When it comes to online security, one of the best things you can do to protect yourself is to use a password manager. Password managers make it easy to avoid reusing passwords across websites, while also generating cryptographically secure passwords that you can use online. They can also be greatly convenient, with support for auto-filling on all of your devices.
Of course, syncing your passwords is completely safe. Your data is stored in a way that only you can decrypt your password vault, but you can also host your own password manager on your NAS if you feel more comfortable with it. There are a few reasons you might want to do that, so long as you're tech-savvy enough to keep it secure.
4 You have full control over your data
You choose what happens to it
This is the main point most people will think of when it comes to self-hosting a password manager. You don't have it in the back of your mind that all of your most important passwords are on some server somewhere. You know exactly where they are, how they're secured, and how they can be retrieved.
That has its own disadvantages too, as all of the responsibility of protecting the data falls solely on you. That also means making sure you have sufficient backups, which in itself can be difficult to get right. You're the complete owner of your data, which carries a lot of good and a lot of bad with it.
To the credit of most of the popular password managers, the major players in the space have robust data protection practices. Bitwarden regularly conducts third-party security audits, as does 1Password. In the event that you self-host your own password manager, you'll need to ensure that your security is up to scratch at all times.
3 Customizable security
You build it from the ground up
When it comes to self-hosting your own password manager, you can customize your security in any way that you want. That includes hosting your own firewall, making it only accessible to a local internet connection, or requiring a reverse proxy or VPN to connect to it. Those may obviously be inconvenient to some extent, but someone who self-hosts their own password manager and is committed to it likely already has many of those systems in place.

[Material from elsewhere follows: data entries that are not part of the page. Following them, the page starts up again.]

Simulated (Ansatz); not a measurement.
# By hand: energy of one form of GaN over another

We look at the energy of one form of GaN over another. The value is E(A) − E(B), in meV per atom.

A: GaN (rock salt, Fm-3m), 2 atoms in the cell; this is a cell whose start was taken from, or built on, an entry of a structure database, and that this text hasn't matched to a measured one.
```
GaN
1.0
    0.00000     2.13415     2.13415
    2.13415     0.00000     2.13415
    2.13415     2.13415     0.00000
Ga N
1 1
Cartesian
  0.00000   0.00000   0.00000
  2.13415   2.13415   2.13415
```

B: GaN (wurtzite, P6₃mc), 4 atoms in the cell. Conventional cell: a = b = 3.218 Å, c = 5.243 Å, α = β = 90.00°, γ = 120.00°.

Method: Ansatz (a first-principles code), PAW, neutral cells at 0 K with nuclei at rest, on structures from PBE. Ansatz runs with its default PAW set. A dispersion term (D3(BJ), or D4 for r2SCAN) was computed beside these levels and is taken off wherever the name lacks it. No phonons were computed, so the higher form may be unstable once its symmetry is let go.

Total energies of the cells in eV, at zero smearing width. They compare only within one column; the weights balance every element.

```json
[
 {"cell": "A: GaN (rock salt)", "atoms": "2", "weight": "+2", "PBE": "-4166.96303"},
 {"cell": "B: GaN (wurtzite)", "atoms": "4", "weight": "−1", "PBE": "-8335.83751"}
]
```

Self-hosting it gives you a lot of options in figuring out ways to protect your data, which can both be a learning experience and can give you peace of mind that what you've set up is the right system for the job. Passwords can be incredibly valuable depending on the service that they protect, so you'll need to go above and beyond for a project like this.
When done right, the security setup that you can build will probably be the best that it any password manager can be, so long as you also keep up to date on security updates and other important changes. It might not be the most convenient, but a server kept on a local network that you manage and monitor will be much easier to protect than a cloud-based password manager that could, in theory, be found to have made poor choices in how it protected its infrastructure.
2 Open-source solutions can be better
Though not always
When self-hosting something like Vaultwarden, you can trust that the code is publicly available and likely to have been audited by many others. Given that popular projects typically have dedicated maintainers, there's usually someone (or multiple someones) in the chain that looks over code that gets committed before it's accepted.
With that said, there have been times when code has been found lurking in open-source projects that slipped under the radar for a long time. One of the most egregious and worrying examples happened in the Linux community, arguably the poster child of what open-source development can do. Code was committed to the XZ Utils library in February of last year after a maintainer spent years gaining the trust of its developers. It took a month for software developer Andres Freund to discover it. He said it “really required a lot of coincidences,” to find it, when he posted about it on Mastodon.
As a result, open-source software isn't always the security bastion that it might appear to be, but it can at least make it significantly harder for malicious code to seep in and go unchecked. Because of the open-source nature of it too, you can even modify it yourself if you wish to add new features or change things up in how it works. It doesn't have to just be used out of the box, though that obviously takes significantly more effort to do than just self-hosting an already robust piece of software.
1 It's completely scalable
From your home to a business
When you self-host something like Vaultwarden, you decide who has access and how it's accessed. In fact, it's quite common for businesses to roll out Bitwarden instances supporting potentially hundreds of employees. You'll need to pay for a license to have more than 10 users even on your self-hosted instance, but the point is that you can decide how it works and who can use it.
There are a lot of options for scaling a password manager to a family, a small business, or a full organization. When you self-host it, you're in control, meaning that there's a lot more flexibility. For example, local access can be crucial, with many businesses opting to put it behind a VPN.